[Devel] Re: [PATCH 4/6] user namespaces: add user_ns to super block

Serge E. Hallyn serue at us.ibm.com
Fri Aug 1 17:06:09 PDT 2008


Quoting Eric W. Biederman (ebiederm at xmission.com):
> "Serge E. Hallyn" <serue at us.ibm.com> writes:
> 
> >
> > The filesystem can figure that out based on current's context, no?
> >
> > With the per-sb user_ns, the default behavior is indeed very limited,
> > but since you want to move all the user_ns functionality into the
> > filesystem, the fs can tag vfsmounts based on the "new remount" you
> > had talked about before.
> 
> I guess I want the filesystem to coordinate.
> 
> >> 	Would this require passing the vfsmount to the filesystems themselves,
> >> or would they be within the VFS code only? If not wholly within the VFS
> >> I wonder if Al Viro would object to this. He's resisted past attempts to
> >> pass the vfsmount structs into more filesystem code paths and I'm
> >> guessing that could affect whether or not this approach can be
> >> implemented.
> >
> > Right, that's the main reason we might want to pursue the per-sb
> > approach.  Otherwise I would prefer the per-vfsmount approach.
> >
> > Eric, if you think the per-vfsmount fight is worth fighting, then by all
> > means let's do it and see what happens.  So in that case ignore patches
> > 3-5 from this set :)
> 
> My intuitive sense is that the treating the handling of different
> user namespaces in the same filesystem is a trivial case of the
> superblock merging that nfs performs.  And that we will preserve
> existing semantics much better if the user namespace is stored
> in the vfsmount.  This allows mount propagation and friends to work
> without surprises.
> 
> The practical limitation I see of storing things outside of the
> vfsmount is when do you setup the mapping to handle a new user
> namespace?
> 
> So yes.  I think it is worth the discussion.  Let's not
> move the vfsmount down, and just move the user namespace pointer
> down as that is fundamentally what we care about.
> 
> Eric

Ok I wasn't thinking right.  We still can't get to a user_ns from
an inode *.

So playing with this a bit tonight, it seems like the best way
to pass the user_namespace up to the fs is just to define new
super_operations which handle the conversions.  Something like
the following.

(This sits on top of the two patches I'm about to send out as
replacements for patches 1 and 2 from my previous posting.)

-serge

>From 0156ae52302a70302b1725450fae7f565195410a Mon Sep 17 00:00:00 2001
From: Serge Hallyn <serue at us.ibm.com>
Date: Fri, 1 Aug 2008 18:55:59 -0500
Subject: [PATCH 3/3] user namespaces: enforce user namespaces for file permission

Add a user_ns to the sb.  It is always set to the user_ns of the task which
mounted the sb.

Define 3 new super_operations.  convert_uid() and convert_gid() take a uid
or gid from an inode on the sb's fs, and attempt to convert them into ids
meaningful in the user namespace passed in, which presumably is current's.
is_capable() checks whether current has the requested capability with respect
to the sb's fs, which is dependent upon the relationship between current's
user_ns and those which the sb knows about.

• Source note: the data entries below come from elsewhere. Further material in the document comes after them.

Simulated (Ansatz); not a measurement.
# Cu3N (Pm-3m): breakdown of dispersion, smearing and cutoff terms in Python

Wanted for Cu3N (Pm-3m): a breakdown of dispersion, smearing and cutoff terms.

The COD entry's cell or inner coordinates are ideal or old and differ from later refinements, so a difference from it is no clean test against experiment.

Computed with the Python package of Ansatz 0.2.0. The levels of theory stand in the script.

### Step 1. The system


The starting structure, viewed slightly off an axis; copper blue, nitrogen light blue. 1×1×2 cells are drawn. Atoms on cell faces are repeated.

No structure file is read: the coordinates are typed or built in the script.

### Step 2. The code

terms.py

If the sb isn't user ns aware - which none are right now - then the new
super_operations won't be defined.  If in that case current and sb have
different user namespaces, then the userids can't be compared.

If current's and sb's userids can't be compared, then current will get
'user other' (we usually say 'nobody') permissions to the inode.

Signed-off-by: Serge Hallyn <serue at us.ibm.com>
---
 fs/namei.c         |   33 ++++++++++++++++++++++---
 fs/super.c         |    3 ++
 include/linux/fs.h |   68 ++++++++++++++++++++++++++++++++++++++++++++++++++++
 3 files changed, 100 insertions(+), 4 deletions(-)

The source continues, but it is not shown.